There are very few true style rebels in golf history. Forrest Fezler was one of them. Not because he chased attention, but because he did something every golfer secretly wanted to do in June heat at a major championship. He ditched the pants.
This week, adidas is making sure nobody forgets it.

Ahead of the PGA Championship in Philadelphia, adidas announced a posthumous partnership with Fezler tied to the launch of the new Ultimate365+ Shorts. The move feels less like golf finally giving credit to one of the sport’s accidental style icons.
Back at the 1983 U.S. Open, Fezler walked into a portable restroom on the 72nd hole wearing slacks and came out in shorts. He finished the round that way, becoming the first player to officially compete in a Tour event wearing shorts. Golf fashion lore has been built on much flimsier moments than that.
The funny part is how normal it feels now.
Walk any driving range during a practice round at a major, and you’ll see tailored shorts, pleated shorts, tech shorts, shorts with inseams so aggressive they belong at a South Beach pool club. Golf has spent the last decade loosening its collar, literally and culturally. Fezler helped crack that door open long before brands started calling everything “modern performance.”
Instead of turning the story into nostalgia bait, adidas is connecting it to where the game sits today. Their athletes will wear special Fezler patches during the week and, fittingly, they’ll lean into shorts during practice rounds whenever the weather cooperates. There’s also a commemorative statue of Fezler in downtown Philadelphia, wearing shorts, of course. Honestly, that detail matters. If you are immortalizing a golf legend known for freeing the knee, there is only one dress code.

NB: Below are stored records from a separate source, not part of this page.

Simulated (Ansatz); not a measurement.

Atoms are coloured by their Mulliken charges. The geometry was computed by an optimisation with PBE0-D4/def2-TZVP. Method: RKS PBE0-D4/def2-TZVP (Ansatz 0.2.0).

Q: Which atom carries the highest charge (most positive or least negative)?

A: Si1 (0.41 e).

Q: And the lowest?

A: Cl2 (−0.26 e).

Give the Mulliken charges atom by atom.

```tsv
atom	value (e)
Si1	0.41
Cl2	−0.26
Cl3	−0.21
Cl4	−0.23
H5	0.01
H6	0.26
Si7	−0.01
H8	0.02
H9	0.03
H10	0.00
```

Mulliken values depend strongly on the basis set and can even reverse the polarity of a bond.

The broader point is that style shifts in golf rarely happen through committee approval. Usually, it takes one person willing to look slightly out of place before everyone else catches up. Fezler probably was not thinking about “reshaping golf fashion” in that portable toilet. He was probably just hot and over it. Which somehow makes the moment even cooler.
And now, more than forty years later, golf apparel is built around the exact things Fezler accidentally championed: comfort, mobility, versatility, and looking sharp without feeling restricted. That’s the lane adidas continues pushing with the Ultimate365+ line. Performance matters, but so does ease.
The best style moments in golf always carry a little attitude. Fezler’s did too.